I was at a party last night with my friend B. B is a very smart doctor and wears a tie to work every day and is very prim and proper, except when he talks about sex, when he is so dirty, so unremittingly filthy that I am going to have to censor him heavily for the purposes of this slightly edited and embellished reenactment of our conversation.
Chiara: [winding up a long incoherent boy-related story] So, yeah. I don’t know. Not worth it. Boys are just not worth it.
B.: Oh, I know.
Chiara: Hmm. What’s going on in your boy world lately? How’s…
B.: ..the drug dealer?
Chiara: Yeah, him.
B.: Not seeing him anymore. He’s fun, but not that bright.
Chiara: Well, right.
B.: But he was [long richly detailed reminiscent description that I can’t reproduce in print], though. Mmmph. Shame to let that go.

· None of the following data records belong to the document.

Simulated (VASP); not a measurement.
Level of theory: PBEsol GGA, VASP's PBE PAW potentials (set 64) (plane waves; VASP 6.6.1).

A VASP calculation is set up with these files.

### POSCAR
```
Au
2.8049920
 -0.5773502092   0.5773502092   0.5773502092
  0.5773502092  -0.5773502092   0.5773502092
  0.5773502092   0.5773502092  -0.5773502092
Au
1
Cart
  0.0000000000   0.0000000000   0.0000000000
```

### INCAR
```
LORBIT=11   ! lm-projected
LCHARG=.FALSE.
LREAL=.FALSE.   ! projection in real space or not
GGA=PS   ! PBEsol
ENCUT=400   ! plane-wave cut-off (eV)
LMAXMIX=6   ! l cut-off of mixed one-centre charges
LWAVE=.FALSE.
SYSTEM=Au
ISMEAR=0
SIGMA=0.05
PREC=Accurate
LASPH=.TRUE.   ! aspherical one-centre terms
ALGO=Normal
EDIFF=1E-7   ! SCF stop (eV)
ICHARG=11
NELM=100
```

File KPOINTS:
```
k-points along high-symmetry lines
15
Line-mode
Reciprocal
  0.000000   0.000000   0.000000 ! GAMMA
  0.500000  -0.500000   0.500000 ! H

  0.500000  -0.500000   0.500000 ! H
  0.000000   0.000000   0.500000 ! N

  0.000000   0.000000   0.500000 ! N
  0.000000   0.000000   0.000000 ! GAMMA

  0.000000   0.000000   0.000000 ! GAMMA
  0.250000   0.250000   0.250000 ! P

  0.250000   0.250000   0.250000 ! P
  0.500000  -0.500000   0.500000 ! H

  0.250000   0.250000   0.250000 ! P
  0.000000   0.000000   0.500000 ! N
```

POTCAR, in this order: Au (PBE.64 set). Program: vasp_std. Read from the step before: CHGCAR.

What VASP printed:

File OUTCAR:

Chiara: You dig that, huh?
B.: Oooh, yes.
Chiara: Huh. I’m not so much into [something that is totally not your business]. You know?
B.: Well, what are you into?
Chiara: [long, richly detailed description of something that is also totally not your business].
B.: Ew!
Chiara: Oh shut up, girl. You are so prissy.
B.: I am not, I just know what I like.
Chiara: Everyone knows what you like.
B.: Well, what about [obtruse technical term that I can’t get into right now]. Eeesh. I just can’t imagine.
Chiara: Never done it.
B.: WHAT?
Chiara: Never even kissed a girl.
B.: [blink]
Chiara: You seem surprised.
B.: I am shocked.
Chiara: I know. Everyone always is. Is it the comfortable shoes or the devil-may-care attitude?
B.: Don’t worry, dear. It will happen one day.
Chiara: Yeah. I guess.
B.: Wait a minute. Are you..?
Chiara: …heterosexual?
B.: I don’t mean to pry.
Chiara: No, no, girl. No harm in asking.
B.: So…are you?
Chiara: I guess. I don’t know. I mean, I like girls, I dig girls and am totally attracted to girls and think they’re hot and get along real well with them in general, and I’ve even fallen in love with a couple of girls, but it’s not a sex thing, you know? Like, I’ve never felt that sparky feeling with a woman. I don’t know what that means.
B.: I think it might mean you’re not gay.
Chiara: I was talking about this with my friend Rob when he was here and he told me that if I’m going to be a lesbian I have to date girls.
B.: He kind of has a point there.
Chiara: Maybe.
B.: Don’t feel bad. I don’t think that means you’re not queer.
Chiara: Oh, yeah, I know. Definitely. Sometimes I’m a gay man in a woman’s body.
B.: I’ve noticed. What are your feelings on [something you should be ashamed for even thinking]?
Chiara: I can see how it works in theory but I’m not sure if the laws of physics allow for it.
B.: Use your imagination.
Chiara: Girl, I am, and it’s blowing my mind.
B.: That’s not the only…
Chiara: GIRL. Hee. PLEASE.
B: Seriously, though, what’s the problem? I mean, you’re lovely and funny, you’re very vivacious, and you’ve got a great rack if you like that kind of thing. I’m sure there are lots of straight men who would be willing to [something he knows nothing about], at least on a casual basis.
Chiara: I know. Straight women and gay men love me. Anyway, I’m not really into super straight guys, you know? My ideal guy is, like only 51% straight. Like juuuust straight enough. He’s also tall and has an accent, a really big vocabulary, and severe emotional issues. If past experience is any guide.
B.: Well, if you ever find him and he’s into [I think it’s illegal in Utah], ring me when you’re done with him.
Chiara: Yeah. As soon as he breaks my heart and leaves me crying in the rain? You’re the first person I’ll text.
Comments
6 responses to “[Dirty!]”
Oh my god this made me laugh.
Straight women and gay men love me.
This is so my life. But with straight men wanting to talk to me about women a lot.
Also, Rob is at least partly correct about having to date girls if you’re a lesbian. I’m saying partly because I’m a lesbian and don’t date much.
You are too much! I don’t think you have to date girls to identify as a lesbian – I met a woman once who politically identified herself as a lesbian, but identified her sexuality as heterosexual. I thought that was really cool.
I volunteer to be your first girl makeout, please!
Bitch! I saw her first!
“My ideal guy is, like only 51% straight. Like juuuust straight enough. He’s also tall and has an accent, a really big vocabulary, and severe emotional issues.”
i just broke up with this guy. he is definitely not the perfect man!